The opening of letters of credit (LCs) for imports fell by 22.64 per cent to $4.68 billion in September of the current fiscal year compared to the same month of the previous fiscal year.
LC opening dropped significantly after the government and Bangladesh Bank (BB) have imposed several conditions on imports aiming to stop the decline in foreign exchange reserves.
According to the latest data from Bangladesh Bank, LCs worth $4.68 billion were opened in September, down from $5.59 billion in August of FY24. The data also showed that LCs involving $6.05 billion were opened In September last year.
At the same time, LC settlements drastically decreased and stood at $4.30 billion in September, which hit 35-month low.
A senior BB official seeking anonymity told The Business Post that many banks have settled deferred LCs which were opened six months ago. “The pressure on settlement of sight LCs is low.”
Citing the latest data, experts think that the government—which tightened LC opening and settlements on imports from the beginning of FY23—is trying to stabilise the US dollar market.
On the other hand, Bangladesh’s private sector credit growth has dropped to a 22-month low of 9.75 per cent in August, according to the central bank data.
The data indicates that importers opened less LCs compared to the previous time. Insiders think that private sector credit growth has continued to drop due to the global economic headwinds and the upcoming election in the country.
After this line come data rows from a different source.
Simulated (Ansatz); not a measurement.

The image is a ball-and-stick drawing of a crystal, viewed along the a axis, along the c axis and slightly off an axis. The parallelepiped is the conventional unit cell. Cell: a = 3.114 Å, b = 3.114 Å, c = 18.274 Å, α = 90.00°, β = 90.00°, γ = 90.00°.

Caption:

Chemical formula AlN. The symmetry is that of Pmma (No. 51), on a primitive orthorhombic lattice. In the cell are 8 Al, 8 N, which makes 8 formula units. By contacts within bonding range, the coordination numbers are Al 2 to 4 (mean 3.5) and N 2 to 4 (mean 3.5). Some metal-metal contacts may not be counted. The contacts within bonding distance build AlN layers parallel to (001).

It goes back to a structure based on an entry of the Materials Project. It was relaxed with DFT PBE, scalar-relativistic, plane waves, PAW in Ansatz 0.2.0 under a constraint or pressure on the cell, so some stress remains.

The central bank also asked banks to inform it 24 hours before the opening of LCs amounting to $3 million or above as part of austerity measures.
Due to the banking regulator’s various measures, the government could have stabilised LC openings at the end of the current fiscal year, they opined.
LC openings fell last year due to BB’s austerity measures and this was a timely initiative, said Ahsan H Mansur, executive director of Policy Research Institute.
He told The Business Post that the central bank restricted imports of luxury and non-essential products amid the volatility in the forex market.
The economist also said that if the central bank and the government had not taken those initiatives to control imports, then the forex crisis would have lingered.
Now the pressure on the forex market is still going on, he said.
In June of FY23, LCs worth $4.23 billion were opened. Compared to the figure, LC opening increased by 4.49 per cent in July.
Despite the downward trend in opening import LCs, the central bank is continuing to pump USD into the market.
In FY23, BB sold around $14 billion to the market from its forex reserves. In FY2021-22, it sold over $7 billion to banks.
Now banks, especially the state-run ones, are getting USD support from BB for settling import payments of Bangladesh Petroleum Corporation, Bangladesh Agricultural Development Corporation and Bangladesh Chemical Industries Corporation, among other government agencies.
The country’s forex reserves continued to fall since August 2021 because of the central bank’s USD selling spree. Foreign exchange reserves were $21.05 billion as per the IMF BPM6 method as of October 5.